Brian Kelly walks off the field after Notre Dame's win against Stanford.

Just two days ago, after Notre Dame finished off an 11-1 season with a blowout win over Stanford, Kelly said the following: “We’ve got one of the best four teams in my mind in the country, without question, and we’re ready to prove it.”

And with the Fighting Irish expected to be ranked No. 5 or No. 6 by the selection committee on Tuesday, it wouldn’t have taken that much for Notre Dame to get in. If Georgia beats Alabama and either Cincinnati, Michigan or Oklahoma State loses their conference championship game, the Fighting Irish would almost certainly be in the final four.

In other words, Kelly bailed on one of six teams that still had a chance to win the national title. That’s not just the action of a broken man, that’s the product of a broken sport.

And college football better get its arms around this insanity before the playoff expands to 12 teams, where theoretically there could be 20-plus schools still in the mix at the height of the coaching carousel.

ESPN or any other television network better think twice about spending billions of dollars on a television product where coaches would rather chase big contracts for themselves than helping the unpaid amateurs etch their names in the history books. If the potential participants don’t care, why should anyone else?

For those who say you can’t blame Kelly for accepting a contract from LSU that is expected to be well north of $10 million per year, that’s bollocks. There is nobody to blame but Kelly for a classless, gutless exit before the kids he recruited to Notre Dame even know whether they’ll have the privilege of playing for a national championship.

By making this move now, Kelly should be a pariah in his profession, never thought of the same way again. He doesn’t care at all about those players, and whatever respect he had earned for his stewardship of the Notre Dame program over the last dozen years has been flushed down the toilet. He should forever be known as little more than a snake and a mercenary.

And yet, the larger story here is about a sport that is speeding toward the edge of an economic cliff while functioning in a manner that fundamentally devalues its core product.

No other sport does this. The Minnesota Vikings can’t offer to double Bill Belichick’s salary while he’s getting ready for the Super Bowl. In professional sports, there are contracts and consequences. In college sports, the culture of agents running roughshod over athletics directors has led to a gradual acceptance of the idea that they can do whatever they want, renegotiate contracts whenever they want and change jobs at will regardless of what it says on a piece of paper.

It’s one thing when a coach leaves for a new job and skips out on the Weed-Eater Bowl. But when it encroaches on the Playoff — the one thing that supposedly still matters in this sport besides money — you’ve got a real problem on your hands.

Notre Dame’s Playoff fate will be decided by a committee of 13 people who supposedly consider every factor involved in a team’s season and potential competitiveness. Will they look at the Fighting Irish the same way knowing that the program has suddenly been plunged into chaos?

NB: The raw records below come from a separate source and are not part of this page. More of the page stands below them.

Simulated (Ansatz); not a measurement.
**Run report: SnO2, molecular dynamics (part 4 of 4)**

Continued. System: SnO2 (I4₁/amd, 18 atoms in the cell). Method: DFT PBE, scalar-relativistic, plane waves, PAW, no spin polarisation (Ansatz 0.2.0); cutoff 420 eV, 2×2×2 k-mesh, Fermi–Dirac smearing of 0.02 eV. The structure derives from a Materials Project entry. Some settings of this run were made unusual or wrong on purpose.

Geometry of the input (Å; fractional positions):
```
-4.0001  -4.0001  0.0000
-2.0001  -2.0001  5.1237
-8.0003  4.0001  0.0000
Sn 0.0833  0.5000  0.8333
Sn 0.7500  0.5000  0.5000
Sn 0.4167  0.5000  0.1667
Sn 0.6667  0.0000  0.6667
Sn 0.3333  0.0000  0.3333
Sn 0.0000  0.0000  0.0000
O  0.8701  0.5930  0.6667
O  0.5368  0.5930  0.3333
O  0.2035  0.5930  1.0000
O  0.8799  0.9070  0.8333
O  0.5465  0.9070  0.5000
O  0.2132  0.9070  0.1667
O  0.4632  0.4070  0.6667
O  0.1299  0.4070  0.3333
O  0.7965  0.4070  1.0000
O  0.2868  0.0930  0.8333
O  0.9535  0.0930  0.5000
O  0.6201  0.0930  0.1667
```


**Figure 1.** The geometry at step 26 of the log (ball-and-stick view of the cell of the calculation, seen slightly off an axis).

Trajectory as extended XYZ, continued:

It’s a fair question and a rotten outcome for the players who worked too hard to be kneecapped like this by a coach who is going to earn eight figures at LSU while they continue to get their scholarship, room and board at Notre Dame.

And yet, it perfectly embodies the current spirit of college football where schools can afford to offer 10-year contracts to coaches they want and dole out huge buyouts to the ones they grow tired of precisely because they aren’t required to pay the players.

If the new standard is $10 million-plus for coaches who haven’t won a national championship, just imagine the extensions Nick Saban, Dabo Swinney and perhaps Kirby Smart are going to be looking for in their next round of negotiations.

This isn’t a sustainable system. At some point, the notion that a coach can take a new job while his team is still in the championship mix needs to be addressed with massive financial penalties and contractual consequences. If not, it’s only going to sow more chaos in the coming years.

As Bohn said, the landscape of college football absolutely changed Monday. It’s just that USC didn’t turn out to be the biggest culprit.